OpenCV's T-API facedetect.cpp sample is hella slow and CPU intensive with OpenCL "on"

Hello,

The “ufacedetect.cpp” from T-API folder in samples folder runs super slow after compilation. When running the compiled code, OpenCL can be seen displayed as “ON” while running the compiled code. There is no difference in performance, OpenCL does not offload CPU usage.

System information (version)
opencv-4.5.5_9
OS: FreeBSD 13.1-RELEASE-p1 amd64
Resolution: 3840x2160
DE: Plasma 5.24.6
WM: KWin
Theme: [Plasma], Breeze [GTK2/3]
Icons: [Plasma], breeze-dark [GTK2/3]
Terminal: konsole
CPU: AMD FX-8350 (8) @ 3.991GHz
GPU: Ellesmere [Radeon RX 580]
Memory: 11708MiB / 32684MiB
Compiler => FreeBSD clang version 13.0.0 (git@github.com:llvm/llvm-project.git llvmorg-13.0.0-0-gd7b669b3a303)

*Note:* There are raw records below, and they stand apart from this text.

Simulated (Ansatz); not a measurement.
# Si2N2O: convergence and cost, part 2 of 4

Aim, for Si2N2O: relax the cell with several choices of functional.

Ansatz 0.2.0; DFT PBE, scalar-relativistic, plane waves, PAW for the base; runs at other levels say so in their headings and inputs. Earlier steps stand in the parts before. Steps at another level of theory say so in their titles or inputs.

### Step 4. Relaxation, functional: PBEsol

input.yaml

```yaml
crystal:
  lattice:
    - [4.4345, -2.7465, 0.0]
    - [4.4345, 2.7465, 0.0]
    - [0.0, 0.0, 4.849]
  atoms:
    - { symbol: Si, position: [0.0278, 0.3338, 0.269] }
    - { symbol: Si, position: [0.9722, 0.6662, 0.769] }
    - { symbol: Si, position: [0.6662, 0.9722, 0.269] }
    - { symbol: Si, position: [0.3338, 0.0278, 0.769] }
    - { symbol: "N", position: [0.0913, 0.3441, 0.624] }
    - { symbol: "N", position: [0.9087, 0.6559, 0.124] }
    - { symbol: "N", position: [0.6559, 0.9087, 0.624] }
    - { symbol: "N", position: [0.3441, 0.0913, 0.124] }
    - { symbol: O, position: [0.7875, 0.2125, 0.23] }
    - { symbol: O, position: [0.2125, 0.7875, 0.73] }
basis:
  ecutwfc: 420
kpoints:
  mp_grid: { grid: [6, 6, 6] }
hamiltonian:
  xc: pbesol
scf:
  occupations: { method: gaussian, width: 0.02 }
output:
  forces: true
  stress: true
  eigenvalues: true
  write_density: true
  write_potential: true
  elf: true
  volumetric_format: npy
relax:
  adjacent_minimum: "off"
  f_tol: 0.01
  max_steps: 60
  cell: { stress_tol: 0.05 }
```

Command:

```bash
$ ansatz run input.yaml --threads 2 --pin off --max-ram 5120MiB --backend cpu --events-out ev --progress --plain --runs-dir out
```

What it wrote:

Here is the output for clinfo:

here is the output for opencv_version --opencl:

 4.5.5
OpenCL Platforms: 
    Clover
        dGPU: AMD Radeon RX 580 Series (POLARIS10, DRM 3.35.0, 13.1-RELEASE-p1, LLVM 13.0.1) (OpenCL 1.1 Mesa 21.3.8)
    Portable Computing Language
        CPU: AMD FX(tm)-8350 Eight-Core Processor            (OpenCL 1.2 pocl HSTR: pthread-x86_64-portbld-freebsd13.1-bdver2)
Current OpenCL device: 
    Type = dGPU
    Name = AMD Radeon RX 580 Series (POLARIS10, DRM 3.35.0, 13.1-RELEASE-p1, LLVM 13.0.1)
    Version = OpenCL 1.1 Mesa 21.3.8
    Driver version = 21.3.8
    Address bits = 64
    Compute units = 36
    Max work group size = 256
    Local memory size = 32 KB
    Max memory allocation size = 3 GB 204 MB 819 KB 204 B
    Double support = Yes
    Half support = Yes
    Host unified memory = No
    Device extensions:
        cl_khr_byte_addressable_store
        cl_khr_global_int32_base_atomics
        cl_khr_global_int32_extended_atomics
        cl_khr_local_int32_base_atomics
        cl_khr_local_int32_extended_atomics
        cl_khr_int64_base_atomics
        cl_khr_int64_extended_atomics
        cl_khr_fp64
        cl_khr_extended_versioning
    Has AMD Blas = No
    Has AMD Fft = No
    Preferred vector width char = 16
    Preferred vector width short = 8
    Preferred vector width int = 4
    Preferred vector width long = 2
    Preferred vector width float = 4
    Preferred vector width double = 2
    Preferred vector width half = 0

Thanks for any help.

Your GPU supports OpenCL 1.1 but afaik OpenCV requires OpenCL 1.2

Hello, thanks for the reply.

OpenCL versions are backwards compatible, need to add a header for which supports it. Haven’t tried this, but it can work.

As far as face detection, I’m using a different much better algo. Such as “libfacedetect”, but using YOLO 4 to detect a human and also face then feed the image to libfacedetect which would do additional face detection.

YOLO 4 is running on AMD GPU RX 580 via OpenCL 1.1 (Clover MESA), using a GitHUB for that:

AMD has a OpenCL runtime through their ROCm’s software stack.

ROCm’s OpenCL

You can try with that, but not sure if that can impact your work.

I had a similar encounter with OpenCL on Radeon GPU with MXnet
but it was solved after I switched to ROCm compiled OpenCL.

1 Like

Thanks for the reply.

I’m well aware of AMD’s new ROCm stack which provide’s it official OpenCL implementation. I would use ROCm first, however it only works for Linux.

I use Unix (FreeBSD) and there are no port or support at all for ROCm on FreeBSD.

Therefore I have no idea how to get OpenCL to work on FreeBSD for OpenCV since there are no ROCm implementation for FreeBSD.

I know YOLO 7 can work with out ROCm using “ncnn” from GitHub, I ask them if I can run it on AMD GPUs and they said yes it could work since they use Vulcan API to do the hardware acceleration.

As for OpenCV using OpenCL for AMD GPUs for Unix OS, I’m not too sure how it could be done, one possibility is to use OpenCL header files which are backwards compatible from OpenCL 1.2 to 1.1.

Thanks.